Followers

Sunday 31 July 2011

Day 161: Chittor (08/07/2011)

When you are travelling, there are days when you rush frantically from place to place trying to see everything in the limited time allotted.

And then there are the really busy days.

A good proportion of people travelling from Pushkar go on to Udaipur which involves a three hour stop over at the train station in Ajmer. What can you do in three hours? Have a long lunch? Find an ATM? Catch up on some reading?

Or hop in a tuk-tuk, drive 15km from town, climb 500m and then spend the afternoon in a mad whirlwind of triumph and disaster, heroism and tragedy whilst travelling 14km around the walls and features of the largest fort ever constructed.

Chittorghar – for those of you who have been paying attention to previous fort related posts, meaning ‘Chittor at the top of the mountain’ – is a little off the beaten track but so worth a visit that Ajmer should market itself as close to the now diminutive hamlet of Chittor rather than the other way around.

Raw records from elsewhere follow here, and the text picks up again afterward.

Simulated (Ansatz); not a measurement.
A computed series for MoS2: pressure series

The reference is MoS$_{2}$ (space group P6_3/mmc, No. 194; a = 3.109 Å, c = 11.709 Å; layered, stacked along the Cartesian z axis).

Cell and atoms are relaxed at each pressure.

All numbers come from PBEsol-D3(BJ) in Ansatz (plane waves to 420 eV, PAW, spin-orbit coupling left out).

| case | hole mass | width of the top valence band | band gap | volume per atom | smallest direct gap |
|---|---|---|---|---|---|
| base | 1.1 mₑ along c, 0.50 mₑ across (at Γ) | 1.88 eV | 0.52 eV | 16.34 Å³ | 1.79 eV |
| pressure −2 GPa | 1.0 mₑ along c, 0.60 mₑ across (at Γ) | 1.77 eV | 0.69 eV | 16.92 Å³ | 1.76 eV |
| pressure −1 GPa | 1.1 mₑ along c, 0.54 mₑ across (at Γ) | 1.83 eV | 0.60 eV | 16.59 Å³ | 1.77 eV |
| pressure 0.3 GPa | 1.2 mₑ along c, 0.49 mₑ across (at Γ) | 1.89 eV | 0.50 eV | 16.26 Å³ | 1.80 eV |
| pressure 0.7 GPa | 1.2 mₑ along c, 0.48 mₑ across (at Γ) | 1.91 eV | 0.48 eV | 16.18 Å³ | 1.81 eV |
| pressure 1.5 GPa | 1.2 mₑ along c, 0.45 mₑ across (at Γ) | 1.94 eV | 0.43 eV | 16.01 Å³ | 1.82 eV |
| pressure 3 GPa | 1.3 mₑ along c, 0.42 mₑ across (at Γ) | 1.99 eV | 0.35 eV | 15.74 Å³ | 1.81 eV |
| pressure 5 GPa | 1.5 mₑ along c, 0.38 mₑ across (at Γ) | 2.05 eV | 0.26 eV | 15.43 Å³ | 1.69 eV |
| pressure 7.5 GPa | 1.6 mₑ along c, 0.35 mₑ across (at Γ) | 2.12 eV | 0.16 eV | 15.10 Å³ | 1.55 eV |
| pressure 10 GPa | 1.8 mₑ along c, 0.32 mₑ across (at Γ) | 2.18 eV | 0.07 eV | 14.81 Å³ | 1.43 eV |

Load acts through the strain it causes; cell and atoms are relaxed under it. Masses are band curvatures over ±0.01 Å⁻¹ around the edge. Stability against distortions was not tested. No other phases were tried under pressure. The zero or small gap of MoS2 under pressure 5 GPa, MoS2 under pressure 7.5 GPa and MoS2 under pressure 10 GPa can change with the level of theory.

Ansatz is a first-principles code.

Maresh wound the tuk-tuk through the series of hair-pin bends that snake up the mountain side, under the arches of one immense gate after another. Just the aspect of the approach through any number of concentric rings of defensive walls is an awesome sight. What lies within is so superb as to be really quite unbelievable.

What is better though, is the tale of Chittor that evokes the very best and worst of chivalry and honour. Its history is littered with great sieges and valiant survival, against all odds. The fort was defended to the last by successive leaders who, with all credit to their men, held out against vastly superior forces and when defeat was inevitable, rode out in full ceremonial dress to attack the besiegers in the certain knowledge that they would die but die honourably.

Such is the size of the fort that on one occasion, 36,000 women committed mass suicide rather than fall into the hands of the attackers when the city was about to fall and the men had ridden out to certain death. Within its walls it encloses huge forested areas where tigers and wild boar were hunted. It has 86 step wells, each probably holding upwards of 100,000 litres of drinking water. The population within the walls was estimated to have been 250,000. The walls are 50m high in places. The gates are beyond sensible counting.

In 1500, the most powerful Mughal Emperor, Akbar is said to have taken a romantic interest in Padmini, a beautiful princess of the ruling Chittor dynasty. Even with his own enormous army and those of his two allies, the siege was long and costly. Eventually Akbar breached Chittor’s defences and entered the fort. Such was the tenacity of the defenders that he held it for only two days before it was recaptured and Akbar was expelled.

What has survived the ravages of warfare is a sublime collection of temples, palaces and monuments that make Chittor unique in both scale and content.

We arrived as the skies were clouding over and within 20 minutes the monsoon unleashed its most ferocious onslaught to date and we were forced to hide in the remains of the ruined royal temple. In the darkness of one room we stood and watched as the rain lashed down. Behind us a previously invisible cow sighed at the intrusion and so we left her to her privacy and dashed across a rain drenched courtyard to join a motley group of gardeners and guides under an arched walkway, there being no tourists apart from us. Behind us the resident dogs congregated to watch the rain come down, some of them not old enough to have seen it before.

The ancient stone gutters did their work and hundreds of gallons of rain water gushed from outlets at regular intervals along the balustrades, before crashing onto the ancient paving stones below. Soaked monkeys reached down from the roofs into the horizontal fountains of water to drink or just to play or sat waiting for the weather to break so that the tourists would return to feeding them.

Time was always pressing us but we raced around the perimeter to see the ornate carved sandstone Jain temple miles from its nearest rival spectacle. We climbed one of the two ornately carved Victory towers, built in 1408 and consisting of 9 stories and 155 steps, mostly in semi-darkness and each one harassed by an unending line of savage and beautiful statues and reliefs depicting birth, life, sex and death. We paused at some stunning step wells, full of the usual emerald green water and descending gracefully to the water’s surface by a geometrically perfect line of 600 year old steps that could have been constructed yesterday.

At Padmini’s palace, the source of much of Chittor’s Troyesque troubles, we marvelled at her gardens and her isolated tower in the middle of a giant step well. All the while we wondered what she must have looked like in the flesh to enchant the most powerful man on the sub-continent into such a colossal and ultimately doomed adventure to possess her.

Reluctantly, we dragged ourselves away and returned with Maresh to the station to undertake the final leg of the journey to Udaipur.

Chittor was not just a pleasant diversion. It surpassed most of what we have seen in India.

Should more people see it?

Probably not, is the selfish answer.